River Bulbourne - Roughdown
River
Bulbourne.
The Bulborne flows south eastwards
Post to the north Boxmoor
Post to the east Two Waters
A41
The A41 from the M25 and the Tring bypass was opened in 1993. This section was built by Amey Construction Ltd. The road is built to dual 2 lane standard with grade separated junctions. The road comes alongside the west-coast main line, crosses the and crosses the London Road
London Road
This was the A41 but lost its primary status when the bypass was built and became the A41. This road is now the A4251
389 Haven House. Hemel Hempstead Community Church. This was a warehouse belonging to the gas works. It is leased to an evangelical group as a church and community base.
449 site of the now demolished Princes Arms, later called Hooden in a Box. There is some speculation if this name relates to Snooks' grave, or to the traditional Hooden Horse.
Boxmoor Baptist Church. 1826 this was between Stratford Way and Russell Place and closely associated with the family of the Missionary, William Carey, after whom the Baptist Church in the Marlowes is named. In 1822 through of Carey’s sisters the church was built. 16 people formed a Christian Church of the Particular Baptist Denomination and by 1863 the church was too small. It was pulled down and a larger one built although that too was too small. Numbers declined in the mid 20th. A burial ground to the rear was apparently cleared in 1984.
Duckhall – this, now used as the name of the gasworks, relates to an area around where a loop of the Bulbourne nears to London Road. There was a Duckhall House somewhere nearby.
Gas works. The gas works here dates from the late 1860s and follows a number of attempts to set up a gas supply in the area. In 1878 The Hemel Hempstead District Gas Company was set up and the rival companies, whose mains were already being used by the new company, were dissolved. The works was supplied with coal via a special extension of the Harpenden and Hemel Hempstead Railway. The works closed in 1960 but holders remain - erected in 1900 to Cutler’s Patent design
Roughdown Common
Chalk Mine. The chalk mine is on common land and sealed. Its’ name was ‘Rough down Mine’ and in 1897-1906 it was owned by William Glover. In 1907 it was owned by Esau Cheshire, who employed three men below ground there. In 1916 the entrance to the mine at the base of the pit was sealed. Later Investigations inside the mine showed the chalk was criss-crossed with orange clay and there were remains of a railway visible on the floor. However it is thought a much larger area of workings lies in an area unsafe to investigate. . A narrow gauge railway could be traced in a line of hummocks and led to a slope out of the quarry.
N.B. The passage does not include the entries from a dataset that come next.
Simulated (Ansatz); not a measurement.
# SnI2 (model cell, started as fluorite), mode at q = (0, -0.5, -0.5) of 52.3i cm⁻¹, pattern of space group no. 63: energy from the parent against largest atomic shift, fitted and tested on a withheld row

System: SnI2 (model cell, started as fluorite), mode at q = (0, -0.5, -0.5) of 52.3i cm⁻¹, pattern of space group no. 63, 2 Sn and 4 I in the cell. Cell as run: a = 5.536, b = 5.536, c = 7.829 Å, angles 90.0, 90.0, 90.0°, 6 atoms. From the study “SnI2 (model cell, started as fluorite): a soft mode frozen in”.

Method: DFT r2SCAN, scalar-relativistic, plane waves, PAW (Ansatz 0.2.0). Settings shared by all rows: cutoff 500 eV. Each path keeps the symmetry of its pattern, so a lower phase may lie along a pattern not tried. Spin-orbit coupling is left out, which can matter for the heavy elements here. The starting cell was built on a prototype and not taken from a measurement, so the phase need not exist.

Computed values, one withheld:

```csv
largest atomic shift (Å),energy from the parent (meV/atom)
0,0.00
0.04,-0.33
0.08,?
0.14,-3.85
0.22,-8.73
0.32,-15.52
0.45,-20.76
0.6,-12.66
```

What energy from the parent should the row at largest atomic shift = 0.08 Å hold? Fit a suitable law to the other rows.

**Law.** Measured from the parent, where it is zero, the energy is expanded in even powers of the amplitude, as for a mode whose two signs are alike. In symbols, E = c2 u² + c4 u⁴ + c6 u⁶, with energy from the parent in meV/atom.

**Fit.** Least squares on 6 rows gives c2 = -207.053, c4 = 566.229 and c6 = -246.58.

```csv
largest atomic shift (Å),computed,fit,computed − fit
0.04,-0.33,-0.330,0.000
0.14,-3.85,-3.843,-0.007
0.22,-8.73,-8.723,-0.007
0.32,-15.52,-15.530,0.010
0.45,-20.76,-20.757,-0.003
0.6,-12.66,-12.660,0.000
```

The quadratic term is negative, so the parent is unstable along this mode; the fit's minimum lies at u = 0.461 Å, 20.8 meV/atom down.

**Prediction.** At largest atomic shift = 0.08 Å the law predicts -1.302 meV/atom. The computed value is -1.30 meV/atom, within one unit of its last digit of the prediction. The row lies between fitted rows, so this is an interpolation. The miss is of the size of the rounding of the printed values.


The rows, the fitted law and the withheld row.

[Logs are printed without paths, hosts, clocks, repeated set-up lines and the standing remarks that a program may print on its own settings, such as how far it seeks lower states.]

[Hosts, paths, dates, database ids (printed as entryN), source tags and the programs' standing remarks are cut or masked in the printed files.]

Bat caves. These were created in 1994 in the old chalk workings by the Hertfordshire and Middlesex Bat Group and the Vincent Trust.
Lower Roughdown. Juniper is growing here on the chalk as well as pyramid orchid which attracts burnet moths
Upper Roughdown
Further Roughdown, This field was given to the Boxmoor Trust to compensate for land taken for the A41 Bypass road. It has been seeded with chalk land grass and plants.
Radio mast
Roughdown Road
Princes or Princess Court. Housing built in what was the yard of the Princes Arms and apparently named after it.
Station Approach
Hemel Hempstead Station The station lies between Watford and Berkhamsted station on the West Coast Main Line. The station was opened by the London and Birmingham Railway in 1837 as Boxmoor station. It was the first terminus on Robert Stephenson’s innovative railway to Birmingham to which trains first ran in 1838. There was considerable opposition to the building of the line and the station locally and thus the station was sited outside the adjacent urban areas. In 1912 it was renamed Boxmoor and Hemel Hempstead by the London and North West railway and in 1930 it was renamed Hemel Hempstead and Boxmoor. Following nationalisation it became known as Hemel Hempstead from 1963. From 1877 to 1948 there was also a junction here with a Midland Railway line to Harpenden but there was no direct connection and that line terminated at the gas works.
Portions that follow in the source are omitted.